We combined two key public datasets on teacher preparation programs to illustrate where new teachers are being prepared in states. We visualized this information in state dashboards that will allow states to see what districts have ready access to newly-minted teachers and to identify “teacher prep deserts”—counties where few or no teachers have been prepared over five years. Our state dashboards also give breakdowns of teachers certified in different subjects to show how many new teachers can step in to fill shortage subject areas. Armed with this information, states and programs can gain a fuller understanding of the degree to which teacher supply is meeting demand and target areas for launching new pathways into the teaching profession or offering online certification programs. 

We also built dashboards of WIOA-funded programs in the state of Colorado. They show where programs are located, which have the highest completion rates, and which offer the highest wage premiums for completers. We demoed these dashboards at a webinar with over 200 registrants representing local workforce staff; state staff from Labor, Education, Adult Education, Higher Education, and Vocational Rehabilitation agencies; state agency staff from other states; Colorado nonprofits and foundations; and national nonprofits and foundations. We’re excited to provide insights on labor supply to more states in 2026!

Studying Apprenticeship Programs in Indiana

Our team secured a grant from Arnold Ventures for the first of a two-phase project studying, mapping, and evaluating apprenticeship programs in Indiana—a leading state in workforce development. In this first phase, we will work with our partners at Upskill America at the Aspen Institute to gather data through focus groups and interviews to map all apprenticeship programs in the state, develop a framework of different programs in terms of the way they structure elements like on-the-job learning, technical instruction, hours of required training, and the types and strength of wraparound supports. To complement these qualitative data, we will link quantitative K–12, postsecondary, and workforce data and early employment outcomes to analyze which program components lead to better job placement, retention, satisfaction, and wages. We’ll use our findings from phase 1 to design a research agenda for phase 2 of the project, whose main objective will be to assess the impacts of program intensity and program components on learners' employment outcomes.

Streamlining Internal Data Tracking

Craft Connect allows learners to log their progress through on-the-job training programs, mentors to evaluate their work, and administrators to monitor and support enrolled learners. All these users generate data. As Craft continues to build and refine capabilities in our tool, the Data and Research Team has focused on streamlining internal data tracking and reporting, ensuring our metrics and definitions are consistent across teams and that internal reporting is frequent and efficient. Working closely with the Product & Technical Operations, Sales, and Workforce Development teams to align definitions, initiate automated reporting, and strengthen validation practices, we have developed systems for continual validation of data collected in our tool and laid the foundation for standardized, automated executive reporting across Craft. As data analysts and researchers, we are especially excited about refining this data infrastructure to be ready to pull data for secure analysis in the coming months.

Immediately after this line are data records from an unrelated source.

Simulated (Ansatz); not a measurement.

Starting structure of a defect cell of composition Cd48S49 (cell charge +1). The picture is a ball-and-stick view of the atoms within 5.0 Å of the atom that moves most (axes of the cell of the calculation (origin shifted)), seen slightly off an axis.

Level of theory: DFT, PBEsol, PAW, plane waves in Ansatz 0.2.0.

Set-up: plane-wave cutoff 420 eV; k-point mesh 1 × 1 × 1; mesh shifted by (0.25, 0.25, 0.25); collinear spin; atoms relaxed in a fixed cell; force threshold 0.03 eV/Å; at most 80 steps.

Forward-Looking Data Infrastructure

Among the greatest contributions Craft can provide is reliable, systematic data on work-based learning. Partners across the space agree that the apprenticeship and work-based-learning data ecosystem lacks consistent definitions and categories, and data reporting varies across both states and industries. Current data systems don’t have systematic or consistent information on program components or requirements, reported or calculable completion rates, or industries and occupations. The lack of dependable public data limits our ability to learn from the programs already in place nationwide. This has made it challenging to create effective policies for work-based learning and reinforces the need for systematic, large-scale data.

Craft can fill a critical need here. With learners and programs logging their own progress, step by step, towards completing their programs, our tool can collect more granular and reliable data on a large scale than is yet available to study work-based learning. Armed with these data, we will be able to fill crucial knowledge gaps and push the evidence base to answer key questions about barriers to completion, program effectiveness, beneficial policies, and meaningful supports.

One of the Data and Research Team’s initiatives this year was to map a data infrastructure that will allow us to analyze these vital questions. We developed a list of data components that will provide critical information on program design and learner characteristics to be integrated into Craft Connect immediately and in the medium term. We evaluated these with the Engineering Team, which has already built out substantial capacity and privacy protections, and we have begun secure data collection on key learner and program metrics.

What’s Coming in 2026

In 2026, we will build on our progress in these areas and launch exciting new initiatives that will bolster Craft’s reputation as a thought leader and trusted partner driving knowledge and evidence in work-based learning.

Building On Our Progress:

  • We’ll continue to position ourselves as a trusted partner to states. Building on the collaborative work we did to launch dashboards visualizing labor supply in Colorado and Pennsylvania, we’re planning to expand this work by developing new partnerships and provide more insights to inform state policies for workforce development.
  • As our research in Indiana gets underway, we will work with our partners at the Aspen Institute to understand which elements of apprenticeship programs are most critical for driving learner success.
  • We will continue to streamline internal data reporting, ensuring consistency and efficiency.
  • With the Engineering Team, we will keep building out Craft Connect’s data infrastructure to collect reliable and detailed data, which we’ll use to generate new insights while protecting user privacy. We’ll also issue surveys to supplement Craft Connect data to be able to study questions about mentorship in work-based learning, what on-the-job learning looks like in different industries, and the types of support built into work-based learning programs.

New in 2026:

  • We’re looking to conduct more grant-funded research on work-based learning, including in apprenticeships, student teaching and educator prep, the healthcare industry, and what workforce development looks like for younger learners, like Career and Technical Education programs in high schools. 
  • We’ll be forging new partnerships with other research organizations and thought leaders focused on work-based learning. We’re aiming to conduct research with trusted partners and publish joint articles and reports.
  • As Craft Connect collects more and more data, we’ll ensure all necessary protections are in place and begin conducting analyses that use internal data to study learners’ progress through work-based learning programs, providing insight on Craft Connect usage, time to complete programs, and barriers to completion.